The objective of current research on internal combustion engines is to further reduce exhaust emissions while simultaneously reducing fuel consumption. The resulting measures often mean an increase in complexity of internal combustion engines, which on one hand increases production cost and on the other hand increases the susceptibility of the overall system to defects. It is therefore necessary to develop technologies which can generate an advantage for the consumer despite increasing complexity. Within the scope of the project “High Efficiency Diesel Engine Concept” (“Hocheffizientes Diesel-Motoren-Konzept” HDMK), funded by the Federal Ministry of Economic Affairs and Energy with TÜV Rheinland as project management organization (funding code: 19U15003A), two engine concepts were investigated and combined on a John Deere four-cylinder inline engine.

On the one hand, a new cylinder activation concept (“3/4-cylinder concept”) was implemented with the aim of reducing fuel consumption. On the other hand, a fully variable valve train was developed for this engine, which both improves the functionality of the 3/4-cylinder concept and can have a positive influence on exhaust emissions through internal exhaust gas recirculation.

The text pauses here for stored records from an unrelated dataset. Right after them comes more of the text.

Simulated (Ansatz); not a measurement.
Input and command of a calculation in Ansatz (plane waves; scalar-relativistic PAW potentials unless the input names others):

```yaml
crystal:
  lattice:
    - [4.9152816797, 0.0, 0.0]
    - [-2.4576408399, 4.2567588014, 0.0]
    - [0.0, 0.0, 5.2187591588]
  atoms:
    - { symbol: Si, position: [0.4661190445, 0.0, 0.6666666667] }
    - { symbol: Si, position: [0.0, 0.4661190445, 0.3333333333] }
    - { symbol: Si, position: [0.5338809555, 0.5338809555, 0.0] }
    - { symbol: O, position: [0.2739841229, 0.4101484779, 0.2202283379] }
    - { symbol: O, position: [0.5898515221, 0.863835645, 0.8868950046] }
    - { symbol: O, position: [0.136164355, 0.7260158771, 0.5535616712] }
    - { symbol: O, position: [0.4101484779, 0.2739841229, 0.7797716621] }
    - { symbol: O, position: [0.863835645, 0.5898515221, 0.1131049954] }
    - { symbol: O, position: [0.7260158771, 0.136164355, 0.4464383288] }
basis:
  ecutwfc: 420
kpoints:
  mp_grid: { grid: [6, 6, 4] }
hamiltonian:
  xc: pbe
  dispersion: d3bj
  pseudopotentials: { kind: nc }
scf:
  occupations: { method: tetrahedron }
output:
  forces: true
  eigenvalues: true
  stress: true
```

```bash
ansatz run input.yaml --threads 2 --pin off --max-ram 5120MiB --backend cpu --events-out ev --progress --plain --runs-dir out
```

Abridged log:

A comparison of this engine concept with its series reference based on measurement data showed a fuel economy advantage of up to 5.2% in the low load field cycles of the DLG PowerMix. The maximum fuel consumption benefit in the low load engine regime exceeded 15% in some of the operating points.

As a final step, the engine was modified for the integration into an existing and working tractor, maintaining the available installation space of the powertrain.